Bass told an audience gathered at City Hall on Monday evening that her administration has already made crucial strides in the fight against homelessness, in part by working more closely with county, state and federal agencies.

Now, Bass urged those with means to donate private dollars to help with the purchase or lease of buildings that can be converted into homes for the city’s unhoused population.

The homeless count conducted in January 2023 — a month after Bass took office — found more than 46,000 unhoused people in Los Angeles, which was an 80% increase since the 2015 count.

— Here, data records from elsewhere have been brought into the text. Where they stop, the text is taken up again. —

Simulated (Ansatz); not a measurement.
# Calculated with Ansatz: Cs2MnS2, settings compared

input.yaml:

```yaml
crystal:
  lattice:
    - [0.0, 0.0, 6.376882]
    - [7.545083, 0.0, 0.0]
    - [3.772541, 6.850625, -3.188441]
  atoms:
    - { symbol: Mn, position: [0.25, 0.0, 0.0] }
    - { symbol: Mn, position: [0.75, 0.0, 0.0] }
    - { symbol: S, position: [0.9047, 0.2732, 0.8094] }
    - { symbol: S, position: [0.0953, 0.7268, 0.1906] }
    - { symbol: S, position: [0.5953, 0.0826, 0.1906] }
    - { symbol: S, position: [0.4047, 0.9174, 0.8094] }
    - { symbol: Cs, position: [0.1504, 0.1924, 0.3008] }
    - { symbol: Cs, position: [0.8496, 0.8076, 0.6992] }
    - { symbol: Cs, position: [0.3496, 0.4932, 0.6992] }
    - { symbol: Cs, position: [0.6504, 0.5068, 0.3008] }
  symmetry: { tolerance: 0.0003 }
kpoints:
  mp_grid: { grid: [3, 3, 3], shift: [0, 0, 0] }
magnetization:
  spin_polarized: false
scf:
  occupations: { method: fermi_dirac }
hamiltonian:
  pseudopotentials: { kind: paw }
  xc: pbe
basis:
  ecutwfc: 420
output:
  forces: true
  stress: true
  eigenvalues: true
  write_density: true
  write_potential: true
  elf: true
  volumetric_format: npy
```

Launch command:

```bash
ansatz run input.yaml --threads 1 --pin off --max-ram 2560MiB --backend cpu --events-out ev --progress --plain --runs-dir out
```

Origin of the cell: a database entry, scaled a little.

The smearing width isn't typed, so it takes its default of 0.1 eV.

“We have brought the public sector together,” Bass said, standing before a room full of elected officials, department heads, business leaders and political appointees. “And now we must prevail on the humanity and generosity of the private sector.”

The pitch comes as Bass is working to break a logjam that has prevented more than a thousand homeless Angelenos from making their way out of interim housing, such as hotel and motel rooms, and into apartments that they can afford.

Bass also used her speech to highlight the ongoing effort to prepare the city for 2028, when it will host the Olympic Games. She also touted her administration’s work in addressing public safety, expanding public transportation and strengthening L.A.’s business climate.

The mayor touted a drop in homicides last year compared with 2022. And she signaled her interest in pursuing a hotly debated project: the long-delayed upgrade of the city’s convention center, for a price tag that could reach least $4.8 billion.

LA Mayor Karen Bass delivers her second State of the City Address at City Hall.
Mayor Karen Bass talked about the cost to all parts of society of leaving people on the street.

(Robert Gauthier / Los Angeles Times)

She told the crowd that her office has challenged the status quo on homelessness — “the crisis on our streets is nothing less than a disaster,” she said — and worked more collaboratively with officials from Los Angeles County, which oversees mental health services. She also touted Inside Safe, her signature program that uses hotel and motel rooms to house people.

“Inside Safe is our proactive rejection of a status quo that left unhoused Angelenos to wait and die outside, in encampments until permanent housing was built,” Bass said.

By April 12, the mayor’s Inside Safe program had moved about 2,600 people indoors from street encampments, according to the Los Angeles Homeless Services Authority.

About half are living in hotels and motels, the agency said. More than a fourth of the program’s participants, or 613 people, have returned to homelessness.

Bass, in her speech, talked about the cost of leaving people on the street. The public “pays the cost of the thousands and thousands of fire, paramedic and police calls,” she said. Shops, restaurants, tourists and office centers also “pay a price” if customers are fearful or businesses leave.

Her new initiative, LA4LA, asks private, business and philanthropic leaders to help the city buy properties and speed up housing.

“LA4LA can be a sea change for Los Angeles, an unprecedented partnership to confront this emergency, an example of disrupting the status quo to build a new system to save lives,” Bass said.

Monday’s speech comes as the mayor prepares to release her budget for the fiscal year starting July 1.

The city budget is under serious financial pressure, triggered in part by lower-than-expected tax revenues and higher salary costs. The increased spending on city employees stems, in part, from a salary agreement negotiated by Bass with the union that represents Los Angeles police officers.

That contract will provide four raises over a four-year period and give officers new retention bonuses to ensure that they do not leave for jobs with other law enforcement agencies. The deal also hikes officers’ starting pay by 13%, taking it up to about $86,000 annually.

On Wednesday, the City Council is scheduled to vote on another package of employee pay hikes negotiated by Bass — this time with thousands of civilian employees. Those agreements are expected to add $1 billion to the annual budget by 2028.

To free up money for the pay increases, Bass is pushing for the elimination of hundreds of vacant city jobs. Those positions, she said during Monday’s speech, “do not fill potholes, sweep streets or staff parks.”

“Too many of these vacant positions have been there for years and years because of flawed budgeting that does not reflect how departments should actually operate,” she said. “So this year, we will eliminate these ghost positions, while we preserve core services — and we will continue to strategically hire based on real life.”

Bass also defended the city’s new contract with the police union, saying it has led to an increase in applicants hoping to join the Los Angeles Police Department.

Bass is still far from her goal of having an LAPD with 9,500 officers. Last month, the Board of Police Commissioners received a report showing that the department was at 8,888.